I'm reading about conditional expectations from Achim Klenke's Probability Theory: A Comprehensive Course, which defines conditional expectations for integrable random variables $X$ with respect to a $\sigma$-algebra $\mathcal F$ as the unique (a.s.) $\mathcal F$-measurable random variable $Y$ for which $\mathbb E[X\mathbb 1_A] = \mathbb E[Y\mathbb 1_A]$ for all $A \in \mathcal F$. The following remark is made to generalize this definition to some non-integrable random variables:
Let $X : \Omega \to \mathbb R$ be a random variable such that $X^- \in \mathcal L^1(\mathbb P)$. We can define the conditional expectation as the monotone limit $$ \mathbb E[X\,|\,\mathcal F] = \lim_{n \to \infty} \mathbb E[X_n\,|\,\mathcal F] $$ where $-X^- \leq X_1$ and $X_n \uparrow X$. Due to the monotonicity of the conditional expectation, it is easy to show that the limit does not depend on the choice of the sequence $(X_n)$ and that it fulfills the conditions of [the definition of conditional convergence].

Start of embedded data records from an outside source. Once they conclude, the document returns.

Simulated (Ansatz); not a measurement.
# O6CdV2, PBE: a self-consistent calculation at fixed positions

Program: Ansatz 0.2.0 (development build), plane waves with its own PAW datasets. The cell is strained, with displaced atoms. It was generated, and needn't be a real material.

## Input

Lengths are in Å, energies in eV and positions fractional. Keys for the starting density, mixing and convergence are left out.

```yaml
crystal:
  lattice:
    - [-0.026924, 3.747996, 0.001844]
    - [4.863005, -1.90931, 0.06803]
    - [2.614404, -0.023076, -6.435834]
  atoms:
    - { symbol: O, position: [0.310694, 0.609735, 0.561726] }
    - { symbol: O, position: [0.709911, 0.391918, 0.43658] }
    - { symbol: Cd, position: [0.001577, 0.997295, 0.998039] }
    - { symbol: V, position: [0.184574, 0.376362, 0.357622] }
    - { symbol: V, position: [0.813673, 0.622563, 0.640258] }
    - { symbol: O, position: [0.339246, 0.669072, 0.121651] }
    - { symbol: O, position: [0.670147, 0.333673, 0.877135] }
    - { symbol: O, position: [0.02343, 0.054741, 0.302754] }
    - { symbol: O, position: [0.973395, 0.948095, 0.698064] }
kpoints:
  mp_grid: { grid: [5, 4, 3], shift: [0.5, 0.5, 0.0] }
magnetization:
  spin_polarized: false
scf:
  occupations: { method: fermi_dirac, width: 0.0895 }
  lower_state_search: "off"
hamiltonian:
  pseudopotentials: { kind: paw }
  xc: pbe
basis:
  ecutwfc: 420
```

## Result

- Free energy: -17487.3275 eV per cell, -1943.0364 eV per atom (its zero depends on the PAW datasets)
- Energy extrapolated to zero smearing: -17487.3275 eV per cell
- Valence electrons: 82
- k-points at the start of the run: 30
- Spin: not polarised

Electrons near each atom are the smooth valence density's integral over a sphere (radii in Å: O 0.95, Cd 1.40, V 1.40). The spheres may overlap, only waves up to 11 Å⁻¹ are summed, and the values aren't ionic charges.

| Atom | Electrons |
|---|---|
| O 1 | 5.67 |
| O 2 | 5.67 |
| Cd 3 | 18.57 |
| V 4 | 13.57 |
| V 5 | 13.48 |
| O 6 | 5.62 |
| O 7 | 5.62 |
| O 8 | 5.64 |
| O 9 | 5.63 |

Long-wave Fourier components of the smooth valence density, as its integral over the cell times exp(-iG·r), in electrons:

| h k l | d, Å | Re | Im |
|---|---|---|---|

(Presumably we want $(X_n) \subset \mathcal L^1(\mathbb P)$ to avoid circular definitions.)
My question: Why do we need $-X^- \leq X_1$?
It's not hard to verify these claims. By monotonicity of conditional expectation, we get that $\mathbb E[X_n\,|\,\mathcal F] \uparrow \mathbb E[X\,|\,\mathcal F]$ (this limit may be infinite). So for any $A \in \mathcal F$, by the Beppo-Levi monotone convergence theorem, since the $\mathbb E[X_n\,|\,\mathcal F]$ are integrable, $$ \mathbb E[\mathbb E[X\,|\,\mathcal F]\mathbb 1_A] = \mathbb E\left[\lim_{n \to \infty} \mathbb E[X_n\,|\,\mathcal F]\mathbb 1_A\right] = \lim_{n \to \infty} \mathbb E\left[\mathbb E[X_n\,|\,\mathcal F]\mathbb 1_A\right] = \lim_{n \to \infty} \mathbb E[X_n\mathbb 1_A] = \mathbb E[X\mathbb 1_A]. $$ If $(\tilde X_n)$ is another sequence with $\tilde X_n \uparrow X$ and $-X^- \leq \tilde X_1$, letting $Y = \lim \mathbb E[X_n \,|\,\mathcal F]$ and $\tilde Y = \lim\mathbb E[\tilde X_n\,|\,\mathcal F]$, then both $Y$ and $\tilde Y$ are $\mathcal F$-measurable (as a limit of $\mathcal F$-measurable functions), and this calculation shows $\mathbb E[Y\mathbb 1_A] = \mathbb E[\tilde Y \mathbb 1_A]$ for every $A \in \mathcal F$. It follows that $Y = \tilde Y$.
I can see that we'd want $X^- \in \mathcal L^1(\mathbb P)$ because otherwise we can't have that both $(X_n) \in \mathcal L^1(\mathbb P)$ and $X_n \uparrow X$. But I don't see why we need $-X^- \leq X_1$. In fact this seems contradictory if we require $X_n \uparrow X$. Am I missing something?
Since your random variables may take negative values you need a generalized version of the monotone convergence theorem. Such a result exists which, in addition to $X_n\uparrow X$, assumes that $X_1^-$ is integrable. We ensure that this is satisfied by assuming $-X^-\leq X_1$.
Note that you can construct a sequence $(X_n)$ with the desired properties by taking $X_n=X1_{\{X\leq n\}}$.